10 Aug 2016

🚀 QEMU Live Migrations: Post-Copy and Auto-Converge features

Cloud lifecycle is a complex process that involves several procedures such as maintenance and upgrades. These operations mostly include migration of workloads. OpenStack provides several options to perform such moving:

Cold migration
Live migrations
Instance rebuilds

From the list above only live migration allows moving an instance from one host to another with almost *zero downtime, which is done seamlessly for the instance itself.

In one of our previous researches we’ve noticed that, by default, QEMU/KVM live migration has a pretty low convergence for heavy-loaded virtual machines. The convergence property reflects the ratio or difference between VM memory transfer speed and VM memory dirty speed during the live migration, if the memory transfer speed is higher or insignificantly lower, then live migration succeeds.

In this post, we’re going to analyze different QEMU features that may help live migrations converge. The most important features are Post-Copy and Auto-Converge.
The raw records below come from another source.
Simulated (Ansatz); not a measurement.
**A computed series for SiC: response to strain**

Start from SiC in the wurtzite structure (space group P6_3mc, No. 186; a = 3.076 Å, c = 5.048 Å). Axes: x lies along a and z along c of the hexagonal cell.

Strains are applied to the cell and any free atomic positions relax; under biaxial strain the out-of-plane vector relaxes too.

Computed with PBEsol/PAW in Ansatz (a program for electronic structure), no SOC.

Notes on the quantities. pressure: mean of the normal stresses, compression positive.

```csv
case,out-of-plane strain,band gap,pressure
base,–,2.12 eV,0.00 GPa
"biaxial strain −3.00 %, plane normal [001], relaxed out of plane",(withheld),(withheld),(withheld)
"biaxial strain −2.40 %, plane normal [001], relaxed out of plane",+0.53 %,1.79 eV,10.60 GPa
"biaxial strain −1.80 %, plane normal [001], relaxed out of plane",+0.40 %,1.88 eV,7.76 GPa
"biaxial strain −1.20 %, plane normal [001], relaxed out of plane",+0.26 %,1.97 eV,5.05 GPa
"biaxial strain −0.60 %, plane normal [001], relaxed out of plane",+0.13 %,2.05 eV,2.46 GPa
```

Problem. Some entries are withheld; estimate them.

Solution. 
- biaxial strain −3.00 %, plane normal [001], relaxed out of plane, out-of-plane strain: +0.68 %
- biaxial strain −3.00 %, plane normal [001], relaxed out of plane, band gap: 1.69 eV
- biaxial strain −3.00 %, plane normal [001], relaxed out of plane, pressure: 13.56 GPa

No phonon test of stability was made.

Auto-Converge (AC). The idea behind auto-converge is pretty simple — by throttling down the virtual CPU execution time, the guest machine is prevented from dirtying memory faster than memory can be transferred over the wire. By default, QEMU throttles vCPU by 20% and increases the throttling rate by 10% each iteration. This guarantees the that guest machine eventually migrates.

Post-Copy (PC). The goal of post-copy is to transfer some portion of memory in normal pre-copy mode, then switch the guest to the destination node and request any missing memory pages on demand. This comes with the additional cost of waiting for a particular page to transfer from the source node, however, post-copy guarantees that guest migrates in a constant amount of time. The downside of using post-copy is that if the destination node fails or there is a network interruption, it becomes impossible to recover the guest machine state as it is distributed between the source and destination nodes.

We wanted to answer the following questions:

How do various parameters of the post-copy and auto-converge features affect the migration outcome?
Does the migration max_downtime parameter have any impact on migration success?

Test Harness

Test Environment

Our setup consists of two hypervisor nodes, one monitoring VM and workstation. The monitoring VM runs on a separate machine. Tests are executed from a workstation which is connected to the same network as monitoring VM and hypervisor machines.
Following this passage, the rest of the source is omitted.